Jack Goes Boating

Given that he's worked with some of the best directors on the planet both on the screen and stage, Philip Seymour Hoffman would seem a natural to step behind the camera. But with the quirky and moribund Jack Goes Boating Hoffman flails wildly, telling a story about unlikeable people living in grim New York apartments who are only interesting due to the bizarre and implausible things they to do improve their lives. It's an adaptation of a play by Bob Glaudini that wears its theatrical roots poorly, taking little advantage of New York scenery or the power of the camera to tell this slight story.

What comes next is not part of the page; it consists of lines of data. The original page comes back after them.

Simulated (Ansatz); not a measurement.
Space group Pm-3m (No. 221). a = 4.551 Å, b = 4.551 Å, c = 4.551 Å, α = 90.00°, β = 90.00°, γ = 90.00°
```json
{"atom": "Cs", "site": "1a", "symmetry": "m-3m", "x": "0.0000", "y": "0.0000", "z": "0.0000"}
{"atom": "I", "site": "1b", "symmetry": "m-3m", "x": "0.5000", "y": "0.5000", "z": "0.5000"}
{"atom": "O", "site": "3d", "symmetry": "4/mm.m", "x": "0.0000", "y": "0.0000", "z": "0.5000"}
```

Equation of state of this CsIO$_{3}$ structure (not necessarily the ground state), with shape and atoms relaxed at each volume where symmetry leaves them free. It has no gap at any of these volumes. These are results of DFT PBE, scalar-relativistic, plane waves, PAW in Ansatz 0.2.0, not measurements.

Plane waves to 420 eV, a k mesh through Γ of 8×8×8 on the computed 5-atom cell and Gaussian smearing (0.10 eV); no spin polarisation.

Starring four well-paid actors who pretend somewhat poorly to be average working-class folks, Jack Goes Boating is one of those stories in which no one has what they want, and they're too paralyzingly insecure to do anything about it. Hoffman is heftier and more pitiful than ever as Jack, a limo driver whose only friends are fellow driver Clyde (John Ortiz) and Clyde's wife Lucy (Daphne Rubin-Vega). Clyde and Lucy decide they've had enough of Jack and his patheticness so they set him up with Connie (Amy Ryan), who works with Lucy at a Brooklyn funeral parlor and is the slimmer, prettier female equivalent of mousy and mumbling Jack.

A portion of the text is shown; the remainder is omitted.